Chapter 2 Quiz: Linear Algebra for AI

Test your understanding of the key concepts from this chapter. Each question has a hidden answer---try to answer before revealing it.


Question 1. What is the result of the dot product $\mathbf{u} \cdot \mathbf{v}$ where $\mathbf{u} = [2, -1, 3]^T$ and $\mathbf{v} = [4, 0, -2]^T$?

Show Answer $\mathbf{u} \cdot \mathbf{v} = (2)(4) + (-1)(0) + (3)(-2) = 8 + 0 - 6 = 2$. The dot product is a scalar computed by summing the element-wise products.

Question 2. If two vectors have a cosine similarity of 0, what does this tell you about their relationship?

Show Answer The vectors are **orthogonal** (perpendicular). Cosine similarity of 0 means the angle between them is 90 degrees, so $\cos(90°) = 0$. In the context of word embeddings, this means the two words have no semantic similarity as measured by the model.

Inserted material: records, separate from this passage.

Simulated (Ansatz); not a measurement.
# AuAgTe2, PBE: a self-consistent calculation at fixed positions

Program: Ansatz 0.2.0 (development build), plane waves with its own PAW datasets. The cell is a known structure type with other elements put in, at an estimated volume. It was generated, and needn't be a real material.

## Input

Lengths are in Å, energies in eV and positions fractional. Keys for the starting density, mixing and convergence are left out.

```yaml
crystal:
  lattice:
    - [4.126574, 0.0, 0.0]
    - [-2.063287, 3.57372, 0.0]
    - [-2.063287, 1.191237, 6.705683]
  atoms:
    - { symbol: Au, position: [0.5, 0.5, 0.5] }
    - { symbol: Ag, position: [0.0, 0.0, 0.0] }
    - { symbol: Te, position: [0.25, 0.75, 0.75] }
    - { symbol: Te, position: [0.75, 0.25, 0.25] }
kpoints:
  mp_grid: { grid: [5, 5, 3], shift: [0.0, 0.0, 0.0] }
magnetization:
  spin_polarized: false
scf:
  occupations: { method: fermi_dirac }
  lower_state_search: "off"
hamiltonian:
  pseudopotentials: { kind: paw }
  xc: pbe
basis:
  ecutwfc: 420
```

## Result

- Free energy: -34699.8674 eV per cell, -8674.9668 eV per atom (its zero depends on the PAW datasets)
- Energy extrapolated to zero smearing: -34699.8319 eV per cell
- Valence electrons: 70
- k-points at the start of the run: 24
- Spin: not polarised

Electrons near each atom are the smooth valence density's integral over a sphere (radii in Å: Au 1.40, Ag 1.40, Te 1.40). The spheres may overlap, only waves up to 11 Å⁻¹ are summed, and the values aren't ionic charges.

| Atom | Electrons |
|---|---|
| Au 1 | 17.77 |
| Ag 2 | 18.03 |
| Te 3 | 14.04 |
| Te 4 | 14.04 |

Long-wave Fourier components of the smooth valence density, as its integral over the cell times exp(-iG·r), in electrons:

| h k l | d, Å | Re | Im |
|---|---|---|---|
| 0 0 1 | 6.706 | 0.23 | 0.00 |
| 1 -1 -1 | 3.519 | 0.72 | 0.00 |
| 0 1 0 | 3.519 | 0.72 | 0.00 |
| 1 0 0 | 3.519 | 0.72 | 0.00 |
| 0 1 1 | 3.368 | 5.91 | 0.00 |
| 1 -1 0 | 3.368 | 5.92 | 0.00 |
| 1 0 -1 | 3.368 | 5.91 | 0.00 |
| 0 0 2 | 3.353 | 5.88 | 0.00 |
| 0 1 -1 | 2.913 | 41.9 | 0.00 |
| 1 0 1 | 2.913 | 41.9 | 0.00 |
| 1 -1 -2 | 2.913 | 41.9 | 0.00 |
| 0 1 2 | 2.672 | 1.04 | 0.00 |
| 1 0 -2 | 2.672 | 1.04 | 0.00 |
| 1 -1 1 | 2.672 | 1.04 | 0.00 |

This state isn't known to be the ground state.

Question 3. What is the $L^2$ norm of the vector $\mathbf{v} = [3, 4]^T$?

Show Answer $\|\mathbf{v}\|_2 = \sqrt{3^2 + 4^2} = \sqrt{9 + 16} = \sqrt{25} = 5$. This is the familiar Pythagorean theorem applied to find the length of the vector.

Question 4. Given a set of three vectors in $\mathbb{R}^2$, can they be linearly independent? Why or why not?

Show Answer **No.** In $\mathbb{R}^2$, the maximum number of linearly independent vectors is 2 (the dimension of the space). Any third vector must be a linear combination of the other two. More generally, in $\mathbb{R}^n$, at most $n$ vectors can be linearly independent.

Question 5. What is the shape of the product $\mathbf{C} = \mathbf{A}\mathbf{B}$ if $\mathbf{A} \in \mathbb{R}^{3 \times 5}$ and $\mathbf{B} \in \mathbb{R}^{5 \times 2}$?

Show Answer $\mathbf{C} \in \mathbb{R}^{3 \times 2}$. The inner dimensions (5) must match and are "consumed" by the multiplication. The resulting shape takes the outer dimensions: 3 rows from $\mathbf{A}$ and 2 columns from $\mathbf{B}$.

Question 6. Is matrix multiplication commutative? That is, does $\mathbf{A}\mathbf{B} = \mathbf{B}\mathbf{A}$ in general?

Show Answer **No.** Matrix multiplication is generally not commutative. In fact, if $\mathbf{A}$ is $m \times n$ and $\mathbf{B}$ is $n \times p$ with $m \neq p$, the product $\mathbf{B}\mathbf{A}$ is not even defined. Even when both products are defined (both matrices are square), $\mathbf{A}\mathbf{B} \neq \mathbf{B}\mathbf{A}$ in general. A notable exception is when both matrices are diagonal.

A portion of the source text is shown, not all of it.